Blooming!!
- Christy Adams-Author
- Aug 29, 2017
- 4 min read

We've all heard the saying, "Bloom where you're planted".
And we all know what it means, I think.
But for those who need a reminder, the meaning is simple: make the best of your current situation and become who you were created to be regardless of where you are.
I love that!!
I was speaking with my friend last week about possibly buying a camper at a campground. I'd looked at some pictures she'd sent and was super excited at the concept of getting away to a quiet area every couple of months and being able to put all of life's problems behind me for a while. The very thought of being able to escape my current situation in my hometown was exhilarating, to say the least.
So in looking at the photos, telling my son about it, and picturing myself signing the papers, I was ready and willing to pack up and go. LOL.
Until my friend sent me a message from her husband telling me that the camper was way overpriced, not the best investment at this time and maybe I shouldn't be so hasty to jump since my home is already between WV and LA, and life for me is not very settled at the moment. She and he made some other good points as well. But it felt as if someone had let the air out of my balloon and I was as sad as a child suddenly. I felt hurt and disappointed that I had to stay here in what feels like pure hell at times. I messaged her and told her all of the reasons that I HAD to go, all the reasons that I NEEDED to move away from here immediately.
I went on about my day of running errands and the normal to-do lists we all have. On my very last stop, everything fell into perspective for me.
I had to visit a body shop and as I was standing outside speaking to the owner, an old boat caught my eye. I'm not sure what they call them but it was like a racing boat and was flat on the ground, not like a boat you take the whole family on.
Anyway, I could see that the boat had been there awhile because there was grass grown up around it and some weeds had even grown up through the front of it. I saw a small briar bush poking up through one of the seats. I joked about being there to buy a good boat and we all laughed.
But what stood out to me the most was in the middle of the old boat, amongst the weeds and the briars was one of the prettiest flowers I've ever seen. It was kind of shaped like a tulip but I know it wasn't one of those. I'm not sure what it was but the little thing was beautiful. It was red and in full bloom. I stood there for a second staring at it as the others talked. I wondered how the little thing survived among all of the weeds around it, trying to choke it out. I thought how unfair it was that the flower had to be there in the ugliest of surroundings when it deserved to be in a big, beautiful garden among God's other handiwork.
I finished my business and started home, unable to get the flower out of my mind. I thought, if only I could somehow dig it up and transplant it to where it belonged, then it would be better off.
After I got home, I settled in and got to work. That's when it all hit me. That flower is EXACTLY where she needs to be. In the middle of that junky, old boat with those ugly weeds and briars.

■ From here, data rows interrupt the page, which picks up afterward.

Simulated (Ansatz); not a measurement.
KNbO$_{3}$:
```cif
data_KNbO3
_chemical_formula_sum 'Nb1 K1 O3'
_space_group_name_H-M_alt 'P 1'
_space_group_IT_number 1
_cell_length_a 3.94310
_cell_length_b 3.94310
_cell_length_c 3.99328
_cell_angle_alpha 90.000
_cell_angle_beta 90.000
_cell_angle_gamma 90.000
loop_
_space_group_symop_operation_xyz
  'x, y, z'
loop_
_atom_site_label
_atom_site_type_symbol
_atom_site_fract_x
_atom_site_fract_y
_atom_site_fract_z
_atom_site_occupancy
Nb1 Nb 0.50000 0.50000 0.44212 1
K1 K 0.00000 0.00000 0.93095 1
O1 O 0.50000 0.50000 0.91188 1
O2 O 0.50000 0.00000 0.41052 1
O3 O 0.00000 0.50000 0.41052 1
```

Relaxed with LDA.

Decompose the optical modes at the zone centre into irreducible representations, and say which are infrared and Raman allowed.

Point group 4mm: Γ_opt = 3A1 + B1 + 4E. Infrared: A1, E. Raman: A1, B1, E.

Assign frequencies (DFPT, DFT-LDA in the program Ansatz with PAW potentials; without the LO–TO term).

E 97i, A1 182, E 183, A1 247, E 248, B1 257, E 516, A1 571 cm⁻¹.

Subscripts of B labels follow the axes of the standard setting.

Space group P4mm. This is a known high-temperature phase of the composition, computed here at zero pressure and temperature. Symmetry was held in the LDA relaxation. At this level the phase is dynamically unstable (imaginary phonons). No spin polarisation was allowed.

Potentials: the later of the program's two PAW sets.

The flower was the ONLY bright spot in the whole lot of wrecked cars and motors. The beauty of the flower stood out among the ugly that surrounded it. It certainly caught my attention and caused me to take thought of some things in my life.
I have a feeling that God put that flower there for a reason. I have a feeling that flower may not like where she is, but she is going to do her best to be who God created her to be; a flower among the weeds. She certainly made me smile and think.
I realized that I can move to a more beautiful place, a quiet garden where I would be happier, perhaps. But maybe I'm needed here in this place surrounded by briars and weeds that try and choke me out. Maybe God wants me to bloom right here for now and bring beauty to a place that otherwise would only be dull. Maybe.
I messaged my friend again.
This time I explained that I need to stay here and face things.
I realized with God you can find peace anywhere you are on the map. I thought of the flower and how she doesn't complain, but stands there and does what she was created to do for God.
So that's when the saying, bloom where you're planted come to my mind. I thought, so what if I need to be here for a while, I'll bloom while I'm here. And I do believe that God has a work for me to complete here first before I am able to move away permenantly. God wants me to learn the difference in moving because it's the right time for it and moving just to run away from problems. And that is exactly now I've been feeling these last few days. I've moved twice in my life to run from problems and let me tell you, they follow you. You don't leave them behind, them little boogers come along, lol.
I know that LA will be home for a while, but not forever. I don't have any desire to live there for the rest of my life. So in the meantime, I'll keep looking and waiting on God. After all, He knows what's best for me.
I'll bloom here in my little hometown and show the love of God to those who may need a bright spot in their day, just like the flower did for me. I'll grow among the weeds and briars that wish to take over the garden. Others will see that it is possible to bloom where you're planted.
Remember to work hard and Dream Big!!